India highlights rich-poor climate split

COP21: Significant changes are being made by India to its energy and environment policies, but they may not be enough to ensure a successful outcome to the UN climate talks.

Two of the biggest emitters of greenhouse gases, India and China, are changing. But while hopes remain high at COP21 − the UN climate change conference − for an effective agreement to reduce emissions, two Indian analysts say there are bleaker realities to be faced.

Their verdict is stark: “The 2015 COP is crucial because it can determine the direction to be taken by global energy generation systems after 2020. But, by current indications, this opportunity will at best lead to a … programme that will be too weak to combat climate change effectively.”

In a briefing called Hot Air: Climate Negotiations and India, Joydeep Gupta and Tirthankar Mandal, of the India Climate Dialogue news and discussion forum, list some of the reasons they are apprehensive about what Paris can achieve.

Ambitious plans

First, they see a split between the emerging economies and the rest of the developing world over what the UN calls “common but differentiated responsibilities” – the fact that developed countries have been emitting greenhouse gases for centuries, unlike the poorer world, and should therefore do more to remedy the problem.

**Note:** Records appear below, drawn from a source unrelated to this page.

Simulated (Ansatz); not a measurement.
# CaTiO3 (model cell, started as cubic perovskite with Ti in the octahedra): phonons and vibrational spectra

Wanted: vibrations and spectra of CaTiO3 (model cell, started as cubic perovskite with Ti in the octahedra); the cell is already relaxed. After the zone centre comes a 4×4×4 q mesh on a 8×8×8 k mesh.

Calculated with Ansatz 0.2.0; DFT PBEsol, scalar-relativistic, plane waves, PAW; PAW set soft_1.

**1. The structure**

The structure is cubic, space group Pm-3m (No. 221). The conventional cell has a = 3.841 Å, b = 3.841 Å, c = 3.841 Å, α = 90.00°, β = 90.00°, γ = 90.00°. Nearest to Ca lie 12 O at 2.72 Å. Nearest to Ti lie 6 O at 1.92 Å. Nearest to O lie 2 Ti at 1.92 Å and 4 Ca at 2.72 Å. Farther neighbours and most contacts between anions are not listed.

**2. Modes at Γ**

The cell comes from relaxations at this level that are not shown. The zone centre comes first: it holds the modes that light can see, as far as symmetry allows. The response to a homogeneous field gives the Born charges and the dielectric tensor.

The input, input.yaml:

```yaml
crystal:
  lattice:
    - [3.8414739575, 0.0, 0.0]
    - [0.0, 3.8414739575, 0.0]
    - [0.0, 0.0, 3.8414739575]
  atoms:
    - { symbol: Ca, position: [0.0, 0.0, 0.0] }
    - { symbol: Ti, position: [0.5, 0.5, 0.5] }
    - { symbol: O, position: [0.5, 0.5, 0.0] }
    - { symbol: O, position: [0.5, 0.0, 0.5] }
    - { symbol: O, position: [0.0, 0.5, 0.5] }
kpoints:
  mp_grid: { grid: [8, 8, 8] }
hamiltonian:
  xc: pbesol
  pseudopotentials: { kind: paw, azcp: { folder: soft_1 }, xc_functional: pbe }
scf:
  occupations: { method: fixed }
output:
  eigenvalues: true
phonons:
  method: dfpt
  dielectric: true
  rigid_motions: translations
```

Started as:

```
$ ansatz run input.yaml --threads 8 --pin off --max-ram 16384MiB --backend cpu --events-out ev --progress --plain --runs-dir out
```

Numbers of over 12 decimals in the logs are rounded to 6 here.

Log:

They point out that the first priority for India, where more than 300 million people still have no access to electricity, is to ensure development.

While it has ambitious plans to generate 40% of its electricity needs from renewable sources such as solar power by 2030, India insists that it must also expand coal-based power generation to achieve its development aims.

Gupta and Mandal write: “The split has been encouraged by the US and some other rich countries, which point out that China and India are now the world’s largest and fourth largest emitters, but gloss over the fact that rich countries have placed almost all the greenhouse gases that have been accumulating in the Earth’s atmosphere from the start of the Industrial Age.

“They also gloss over the fact that per capita emissions in China are one-third of those in the US, and those in India one-tenth. The split has enabled rich countries led by the US to effectively dismantle the original UNFCCC pillar of differentiation between rich and poor nations.

“Now – except on paper – there is no top-down legal global emission reduction target to be allocated to rich nations. Instead, there are voluntary bottom-up INDCs [Intended Nationally Determined Contributions].”

Voluntary mechanism

Coupled with that is the European Union’s eagerness for the Paris agreement to have legal force. The French president, François Hollande, has said that there can be no agreement without this. But the US Congress is almost certain to reject such a move, so probably the Paris outcome will be a voluntary pledge-based emission reduction mechanism.

“The big problem with that,” Gupta and Mandal write, “is that the increasingly scary findings of scientists will have little impact on commitments. At best, this mechanism will mean global average temperature rise does not shoot beyond 3°C, the point identified by scientists after which they find it very difficult to predict impacts.

“This will also mean that the pressure to control emissions will be increasingly on emerging economies, since these are the ones – especially India – whose emissions are predicted to grow significantly.”

The Paris summit, they write, is likely to come up with a common minimum programme, but even to implement that will need trillions of dollars − and the most glaring problem is the lack of money.

The rich world pledged at the Copenhagen climate talks in 2009 to provide $100 billion a year by 2020, but “the Green Climate Fund has only about 10 per cent of that in its kitty right now”. And finance is likely to be one of the key issues at the summit.